I know how hard it is to get young kids out of the house to go somewhere - even quick outings require you to pack enough snacks, diapers, and toys to make you think you’ll be gone for a week. And who wants to wrestle kids in and out of carseats just to find out that your destination isn’t kid-friendly? That’s why I’ve decided to visit Triangle area sites to see if they’re worth your trip. I won’t use a rating system but I’ll try to describe what you’ll see well enough for you to decide if your kids would find it interesting. I’ll also give you the heads up on bathrooms, stroller accessibility and any other SNAFUs I encounter.


Imagination Station - Wilson


        On a blustery October day, after my wife returned to work from maternity leave, the three of us men hit the road for some adventure. My toddler seems to like riding in the car - he's been asking to go some place all week. Maybe he'll be a truck driver when he grows up. As soon as I got him and his brother in the car I taught him a new phrase - "We're off!"

       We approached our destination through Wilson's historical district along tree-lined streets amidst antebellum and federal style homes. It was clear as soon as we entered the downtown area that there is a need for urban renewal.

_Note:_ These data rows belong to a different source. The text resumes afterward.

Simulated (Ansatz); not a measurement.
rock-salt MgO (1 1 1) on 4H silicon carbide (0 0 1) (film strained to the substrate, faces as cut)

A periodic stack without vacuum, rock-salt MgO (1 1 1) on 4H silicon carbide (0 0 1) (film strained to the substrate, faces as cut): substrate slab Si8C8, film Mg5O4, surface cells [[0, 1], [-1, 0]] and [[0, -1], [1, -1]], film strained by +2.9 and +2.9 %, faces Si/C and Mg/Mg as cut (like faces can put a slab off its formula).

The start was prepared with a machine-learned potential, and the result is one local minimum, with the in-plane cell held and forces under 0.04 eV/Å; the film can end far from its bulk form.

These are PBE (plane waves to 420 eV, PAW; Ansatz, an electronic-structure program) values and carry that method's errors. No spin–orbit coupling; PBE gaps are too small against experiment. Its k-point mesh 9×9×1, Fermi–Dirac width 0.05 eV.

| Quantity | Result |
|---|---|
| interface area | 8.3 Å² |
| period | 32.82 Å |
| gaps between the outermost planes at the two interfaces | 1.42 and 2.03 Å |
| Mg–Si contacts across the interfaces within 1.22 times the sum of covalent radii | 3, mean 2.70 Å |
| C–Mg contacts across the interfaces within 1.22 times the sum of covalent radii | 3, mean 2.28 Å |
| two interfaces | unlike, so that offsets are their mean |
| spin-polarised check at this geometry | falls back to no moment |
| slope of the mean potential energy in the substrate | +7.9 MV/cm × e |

       The Imagination Station is housed in a building that has been used as a courthouse and a post office. Limited parking is available in the rear of the building. Five dollars will pay for your adult ticket. Because the two boys were under three they got in for free.

       We had the whole Museum to ourselves and we puttered around the first floor with its exhibits on simple machines and the human body. The exhibits are meant to be kid-friendly and interactive but unfortunately many of the ones relating to the human body are not working. The collection of exhibits seem somewhat mismatched as if they were found at a carnival's going out of business sale and thrown in a room together. There is a building block station that kept my toddler's interest for a little while but it wasn't long before we were ready to see what was on the next level.

A mouth display on the first floor

       Upstairs is where you can find the old courtroom which is now used during birthday parties for science demonstrations. As I followed my toddler into the jury box I couldn't help but wonder what kind of grisly testimony may have been heard in that space. The second floor is also where you can find the live turtles, lizards and snakes. There are two noteworthy exhibits in this room. One was the largest snake I have ever seen alive and close up - an albino ball python that was thicker than my arm in diameter. I couldn't get over the shock of seeing a snake that large coiled in his habitat in the corner of the room. The other exciting display was an open top enclosure at floor level where a live tortoise was being kept. Even though my toddler could reach the tortoise, it was unclear if the Museum expected him/her to be touched. And then there's the whole thing about salmonella with turtles that I didn't know if it applied to tortoises as well so we just kept our hands to ourselves.

This cell phone picture does not do this ball python justice!

        On the second floor, near the restrooms, you can also find the Curiosity Room for children under five. The room is furnished like a daycare with loads of preschool toys and books that are quasi-scientific in nature. Needless to say we spent a long time in that room. I have to say one of my favorite parts of this whole adventure was playing with the dinosaur figures with my toddler in that room.

The Curiosity Room

      The third floor of the building houses the NC Museum of the Coastal Plain which is a one room gallery featuring changing exhibits. The current exhibit is a photographic essay of African American gardens.

     The staff at the Station was very nice and I would recommend checking this place out only if you live in Wilson or very close. Of greater interest to my toddler than the Museum was the constant train whistles he heard nearby. I asked one of the staff if there was someplace in town we could go to watch trains coming and going. She suggested the Amtrak station a block down from the Museum on Nash St. We spent a few minutes parked at the station hoping to give my toddler the train fix he so desperately craved. But alas, even though we had heard trains pulling in all morning, the time we spent at the station didn't bear fruit.